Earlier this week my lovely and thoughtful fiance brought me home a couple of books on stonemasonry from the library, one of which was a thin little volume called The Forgotten Art of Building a Stone Wall by Curtis P. Fields. A Yale graduate and retired director of the Yale University Alumni Fund Association, Fields and his wife spent their last years on Penny Wise, their 200 hundred-acre farm in Vermont, where he learned to rebuild the miles of stone walls that snaked around the property.
The book is touching in Fields' genuine enthusiasm and appreciation for the craft of stone wall building, but otherwise uninformative and at times, misleading. His knowledge of stone wall construction basically came from the teaching of an old Vermonter, one Mr. Littlefield. This Mr. Littlefield taught him to split stone using wedges and how to stack flat rocks on top of one another, but that is pretty much the extent of it. Fields recommends the use of flat stones and doesn't even approach the art of round-rock wall building.

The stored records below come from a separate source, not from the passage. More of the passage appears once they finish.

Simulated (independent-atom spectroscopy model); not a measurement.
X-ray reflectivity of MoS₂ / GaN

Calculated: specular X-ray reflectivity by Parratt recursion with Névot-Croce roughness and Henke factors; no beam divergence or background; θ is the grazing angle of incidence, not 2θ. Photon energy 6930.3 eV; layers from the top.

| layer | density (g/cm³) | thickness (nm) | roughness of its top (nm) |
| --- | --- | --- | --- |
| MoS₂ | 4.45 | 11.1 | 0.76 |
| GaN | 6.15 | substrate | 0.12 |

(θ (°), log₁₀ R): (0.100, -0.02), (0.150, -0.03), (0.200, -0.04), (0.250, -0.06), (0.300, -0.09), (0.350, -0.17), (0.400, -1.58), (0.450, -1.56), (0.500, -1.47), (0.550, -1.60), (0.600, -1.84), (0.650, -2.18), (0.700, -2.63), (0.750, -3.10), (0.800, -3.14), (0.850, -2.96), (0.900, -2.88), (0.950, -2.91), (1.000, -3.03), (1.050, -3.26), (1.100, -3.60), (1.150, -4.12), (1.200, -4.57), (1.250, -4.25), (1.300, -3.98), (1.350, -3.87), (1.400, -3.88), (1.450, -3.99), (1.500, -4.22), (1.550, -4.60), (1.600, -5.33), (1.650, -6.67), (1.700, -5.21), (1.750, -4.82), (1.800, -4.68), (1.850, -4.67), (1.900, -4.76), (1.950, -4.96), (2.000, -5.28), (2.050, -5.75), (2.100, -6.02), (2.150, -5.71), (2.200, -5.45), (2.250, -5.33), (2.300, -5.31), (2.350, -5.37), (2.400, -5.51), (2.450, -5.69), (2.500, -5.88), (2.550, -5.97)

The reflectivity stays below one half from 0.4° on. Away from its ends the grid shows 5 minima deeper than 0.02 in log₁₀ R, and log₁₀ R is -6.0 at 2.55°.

I was intrigued by the descriptions and photos of the hand-tools they used to split stone with in the fields, particularly the long chisel used to "drill" holes with. The product of the modern age that I unfortunately am, I have never drilled a hole in stone with anything other than a hammer drill; and I am now on the hunt for a good drill chisel. All in all, it was an enjoyable one-hour read--being a short, illustrated 61 pages in length--but I wouldn't run out searching for a copy or add it to my personal library.
Postscript
That being said; Mr. Fields, (who passed away shortly after the writing of his book and who may be up there somewhere reading this) your passion for stonework is noted and appreciated, as is the effort you put forth in the writing of your guide. I hope you are building stone walls in the great beyond and I hope the stones are lighter there than they are here.